New IF report highlights need for young people to register to vote

In the wake of the recent National Voter Registration Drive, David Kingman argues that IF’s latest piece of research shows just how important it is for young people to register to voteElection - Young Voter Casts Ballot

The UK currently has one of the sharpest divides in electoral participation between different generations of any country in the EU, which has created a situation where young people are not only far less likely to vote than their older counterparts, but their votes are also becoming less significant because of the UK’s ageing population. What can young people themselves do to change this?

Are we becoming a gerontocracy?

These issues were analysed in detail in IF’s most recent research paper The Rising Tide of Gerontocracy, which attempted to quantify how the ageing of Britain’s electorate risks leaving young people increasingly disenfranchised. As the analysis – undertaken by Dr Craig Berry of the Sheffield Political Economy Research Institute (SPERI) – demonstrated, the median age of people who voted had risen to 51 at the 2015 general election, while by the next general election in 2020, of those who are eligible to vote more will be over 50 than in their 20s and 30s.

The reasons why so many young adults choose not to vote are complex. The most recent ONS research into public attitudes towards politics reveals that propensity to vote is closely related to age: the likelihood of people saying they had no interest in politics fell steadily as they got older, while the share who agreed with the statement that they saw voting “as a civic duty” increased with age. It is also worth bearing in mind that in the current era young people are not the only ones who express a profound sense of skepticism towards institutional politics: the same ONS research found that just 24% of the entire UK population said that they “tended to trust” the government.

However, there is a danger that a certain proportion of young adults may end up not voting because they find they are no longer registered when they turn up at the polling station. The problem of administrative disenfranchisement has been exacerbated over the last year by the introduction of Individual Electoral Registration (IER), a new system under which it falls to individuals to register themselves rather than one member of a household being able to do it on behalf of everyone who lives there.

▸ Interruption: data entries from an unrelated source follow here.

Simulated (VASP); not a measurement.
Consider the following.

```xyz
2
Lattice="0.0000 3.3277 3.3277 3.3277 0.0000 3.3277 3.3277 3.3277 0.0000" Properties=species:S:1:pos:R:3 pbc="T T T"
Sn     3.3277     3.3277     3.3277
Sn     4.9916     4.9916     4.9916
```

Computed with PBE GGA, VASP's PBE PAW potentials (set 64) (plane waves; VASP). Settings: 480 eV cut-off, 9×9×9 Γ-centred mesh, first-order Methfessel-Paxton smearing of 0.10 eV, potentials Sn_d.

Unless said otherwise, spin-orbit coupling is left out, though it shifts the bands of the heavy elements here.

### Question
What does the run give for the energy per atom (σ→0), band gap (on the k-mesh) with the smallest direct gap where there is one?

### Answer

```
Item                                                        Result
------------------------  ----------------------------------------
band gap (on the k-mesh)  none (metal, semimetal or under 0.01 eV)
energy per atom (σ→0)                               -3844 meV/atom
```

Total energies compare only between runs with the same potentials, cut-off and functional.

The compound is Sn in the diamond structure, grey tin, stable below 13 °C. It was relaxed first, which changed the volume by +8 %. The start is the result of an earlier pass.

Data on the number of registered electors in England and Wales show that it fell by over 750,000 people during the period in which IER was implemented. Concerns had previously been raised that its implementation would disproportionately affect young adults because they are likely to change their address more frequently than older voters, for example if they are living at university away from home or in the private rented sector. The data reveal that several of the constituencies which saw the largest falls in the number of registered voters – such as Liverpool Riverside (where it fell by over 15%) and Newcastle upon Tyne East (-13.8%) – were also ones where a very high proportion of the population is aged 18–30.

National Voter Registration Drive

Clearly, it needs to be emphasised to young adults that they may have dropped off the electoral register because of IER without realising it. To be fair to the government, they are attempting to do something about this problem: this year parliament endorsed designating the week between 1 and 7 February as the National Voter Registration Drive, building on an event which has been held for the past few years under the auspices of political education charities such as Bite the Ballot.

Its goal was to educate people who aren’t registered to vote about why it is important for them to do so, and how easy it is now that it can be done via a simple online form. It is to be hoped that the 2016 National Voter Registration Drive persuaded a few of the UK’s disenfranchised young people to register, as this is the first step towards creating a more generationally balanced democracy in the UK.